Frank Minis Johnson, Jr. was born in Haleyville, Alabama, in 1918, as the oldest of seven children. Haleyville was a small town in the hills of northwest Alabama in Winston County. During the civil war, Winston County rejected slavery, tried to secede from the state of Alabama and remained neutral in the war. Frank graduated from the University of Alabama Law School along with his classmate, George Wallace, the same George Wallace who eventually became Governor. Frank joined the army, won a bronze star at Normandy and was wounded twice with Patton's army. By 1952 he was in charge of the Alabama Veterans for Eisenhower and was rewarded for his service by being appointed United States Attorney for Northern Alabama. In 1955, largely at the urging of a Nebraskan, Attorney General Herbert Brownell, Frank Johnson, at the age of 37, became the youngest member of the Federal judiciary.

Fred Gray was born in Montgomery, Alabama, in 1931. When he was 12 he traveled to Tennessee to attend the Nashville Christian Institute and he was such a good student that the school's president hired him to travel the countryside raising money and recruiting students. He finally returned to Montgomery hoping to enter the ministry or to become a teacher. In his junior year of college he saw conditions that caused him to want to be a lawyer. Unlike Frank Johnson, Fred Gray could not enroll in the University of Alabama law school because he was black. So he traveled to Cleveland and graduated from Case Western Reserve Law School. In September of 1954, at the age of 23, Fred Gray returned to Montgomery and was admitted to the Alabama Bar. As he opened his office he pledged to himself to "destroy everything segregated that he could find."

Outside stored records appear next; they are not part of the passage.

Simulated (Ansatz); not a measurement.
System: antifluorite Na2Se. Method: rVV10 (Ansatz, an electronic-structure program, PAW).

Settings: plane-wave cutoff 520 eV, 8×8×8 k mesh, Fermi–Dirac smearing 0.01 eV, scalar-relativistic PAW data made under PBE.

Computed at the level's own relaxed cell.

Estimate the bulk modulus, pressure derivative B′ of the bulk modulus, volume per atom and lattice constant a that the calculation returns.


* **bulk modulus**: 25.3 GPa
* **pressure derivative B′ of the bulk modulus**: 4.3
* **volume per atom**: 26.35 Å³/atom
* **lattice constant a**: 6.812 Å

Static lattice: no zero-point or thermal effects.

Fourteen days before Fred Gray took his oath as a lawyer, a young 25-year-old minister arrived in Montgomery to begin his ministry at the Dexter Avenue Baptist Church. He had just received his Ph.D in Systematic Theology at Boston University. A native of Atlanta, he had some experience as an associate pastor in his father's church, but this was his first head ministry.

In 1913 in Tuskegee, Alabama, a baby girl was born to James McCauley, a carpenter, and Leona McCauley, a teacher. Her parents soon separated. At age 11 when she entered the Montgomery Industrial School for Girls she remembered her mother's advice: "take advantage of the opportunities, no matter how few they are." After graduating from Alabama State Teachers College she settled in Montgomery, married a barber, and began work as a seamstress at a local department store.

The year 1955 was coming to a close as she waited after work at the corner in front of the Empress Theater for the Cleveland Avenue bus. The Empress might have been showing the Oscar winning movie "Marty" for which Ernest Borgnine won best actor. The top two songs of that year were "Rock Around the Clock" by Bill Haley and the Comets and "Love and Marriage" by Frank Sinatra. Television was well established and the best shows of 1955 included the Phil Silvers Show, the Ed Sullivan Show, Lassie, and Your Hit Parade. Disneyland opened in Anaheim, California, Ford Motor Company introduced the Thunderbird, Eisenhower held the first televised presidential news conference, and two fast food chains, McDonalds and Kentucky Fried Chicken, opened their doors to the public.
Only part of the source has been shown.